Money is flying out of China. An estimated $676 billion left the world's second-largest economy last year, according to a report from the Institute of International Finance.
That's a lot more than the $111 billion that fled all emerging markets -- including China -- in 2014.
Capital outflows from China accelerated in the final quarter of 2015, the report said, as overseas investors grew increasingly wary of the country's slowing economic growth and stock market turmoil. Chinese companies also rushed to pay off foreign loans as the yuan weakened.
The bleeding doesn't look like it'll stop anytime soon. China is expected to "see further large overall capital outflows as it continues to struggle against macro headwinds and to intervene heavily to stabilize its currency," the report said.

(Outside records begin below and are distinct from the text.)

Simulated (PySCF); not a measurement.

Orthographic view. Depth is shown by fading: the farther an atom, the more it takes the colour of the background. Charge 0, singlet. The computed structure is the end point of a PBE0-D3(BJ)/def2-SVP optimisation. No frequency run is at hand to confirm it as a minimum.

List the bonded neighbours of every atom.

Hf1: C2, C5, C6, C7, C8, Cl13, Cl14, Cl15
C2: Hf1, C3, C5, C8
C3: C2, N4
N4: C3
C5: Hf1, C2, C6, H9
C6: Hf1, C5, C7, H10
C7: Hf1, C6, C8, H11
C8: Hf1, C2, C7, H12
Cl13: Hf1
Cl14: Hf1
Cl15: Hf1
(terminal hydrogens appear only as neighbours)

Investors have been trying to get at least some of their money out of China as the value of the yuan plummets, and the country's stock markets swing wildly. Many see better opportunities abroad, whether it's in real estate or foreign markets.
A whopping $200 billion left China last August alone, when the People's Bank of China forced a surprise devaluation of the yuan, according to the U.S. Treasury.
China limits the amount of money an individual can move out of the country to $50,000 per year. But in response to increased capital flight, Beijing last September went so far as to clamp down on the amount of cash its citizens can withdraw from ATMs overseas -- another attempt to stop money from leaving the country.
Outflows can put the yuan under pressure, pushing it down even more and increasing pressure on the central bank to act to support the currency. China has already been intervening in currency markets -- in the third quarter last year, the government spent as much as $230 billion to prevent the currency from depreciating further, according to the U.S. Treasury.
Economists surveyed by CNNMoney estimate the yuan will fall another 3% from current levels by the end of 2016.